Virtual participation: Zoom details available here
Speaker: Dr Alessandro Lunghi, Trinity College Dublin
Title: "Spin relaxation in solid-state materials: case closed...?"
Abstract: The possibility to use of spin as a fundamental building block for quantum technologies is conditional on our ability to generate coherent quantum states and coherently drive them. Despite the success of some physical platforms based on spin, the coherence of these systems is critically limited by temperature. The interaction between spin and lattice vibrations, namely the spin-phonon coupling, is the main limitation to spin coherence, and understanding this fundamental interaction plays an important role in the design of highly coherent spin qubits. Despite its importance, spin-phonon interaction is yet not understood. In this seminar, I will show the progress in building a quantitative quantum theory of spin-phonon decoherence for solid-state materials. I will explore the theoretical framework behind relaxation theories and how it can be implemented in a fully non-parametric fashion thanks to advanced electronic structure simulations. Results for several chemical systems, ranging from molecules to solid-state defects and impurities, will be presented in order to demonstrate that a universal understanding of spin-phonon relaxation has been virtually achieved. I will then discuss how this information can be integrated together with machine learning and high-throughput numerical techniques to advance the design of new materials with ideal properties for quantum technologies based on molecular spin qubits.

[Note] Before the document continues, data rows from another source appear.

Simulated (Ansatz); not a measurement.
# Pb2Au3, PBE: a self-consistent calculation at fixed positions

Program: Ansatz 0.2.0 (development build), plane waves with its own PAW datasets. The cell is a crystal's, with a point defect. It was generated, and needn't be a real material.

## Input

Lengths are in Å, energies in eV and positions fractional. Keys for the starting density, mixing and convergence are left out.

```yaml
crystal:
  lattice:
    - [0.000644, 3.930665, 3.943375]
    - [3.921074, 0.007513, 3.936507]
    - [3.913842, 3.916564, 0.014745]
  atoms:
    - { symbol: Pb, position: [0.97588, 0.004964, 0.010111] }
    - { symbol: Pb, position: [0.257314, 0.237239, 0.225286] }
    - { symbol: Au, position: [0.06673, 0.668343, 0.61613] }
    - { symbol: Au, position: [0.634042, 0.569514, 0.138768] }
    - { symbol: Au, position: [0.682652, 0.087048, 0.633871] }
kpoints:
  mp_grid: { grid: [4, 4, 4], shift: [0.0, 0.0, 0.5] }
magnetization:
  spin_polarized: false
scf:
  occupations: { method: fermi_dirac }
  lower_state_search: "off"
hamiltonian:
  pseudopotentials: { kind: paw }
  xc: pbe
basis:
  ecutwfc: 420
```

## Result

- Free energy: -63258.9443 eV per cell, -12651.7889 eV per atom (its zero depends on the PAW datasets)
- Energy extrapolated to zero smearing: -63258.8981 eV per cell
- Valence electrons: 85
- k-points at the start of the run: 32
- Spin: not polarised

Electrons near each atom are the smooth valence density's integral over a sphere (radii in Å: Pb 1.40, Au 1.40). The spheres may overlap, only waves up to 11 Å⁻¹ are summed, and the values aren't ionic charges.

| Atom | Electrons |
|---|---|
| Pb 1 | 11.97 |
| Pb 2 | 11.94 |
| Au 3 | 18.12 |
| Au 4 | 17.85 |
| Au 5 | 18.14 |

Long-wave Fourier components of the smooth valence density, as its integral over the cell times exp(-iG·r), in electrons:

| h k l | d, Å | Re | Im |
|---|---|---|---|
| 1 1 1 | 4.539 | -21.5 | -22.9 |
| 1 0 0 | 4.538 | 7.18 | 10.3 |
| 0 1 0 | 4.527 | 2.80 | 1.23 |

Bio: Alessandro holds a Ph.D. in computational inorganic chemistry, awarded in 2016 by the University of Florence. After his postgraduate studies, he joined the group of Prof. Sanvito at the School of Physics of Trinity College Dublin, where he started working on machine learning methods for the design of new molecular materials and a universal first-principles theory of spin-phonon relaxation in magnetic molecules. In 2020 he was awarded a European Research Council Starting Grant to pursue his research vision on these topics and in 2021 he was appointed as Assistant Professor in Physics at Trinity College Dublin, where he has now established the Quantum Materials Dynamics group.
Alessandro's research group develops ab initio multi-scale computational strategies for the design of spin systems of interest for quantum science, magnetic resonance, spintronics, and many other fields. They combine advanced electronic structure theory, open quantum system theory, and machine learning in order to establish a rigorous understanding of spin dynamics and to design novel materials with tailored properties.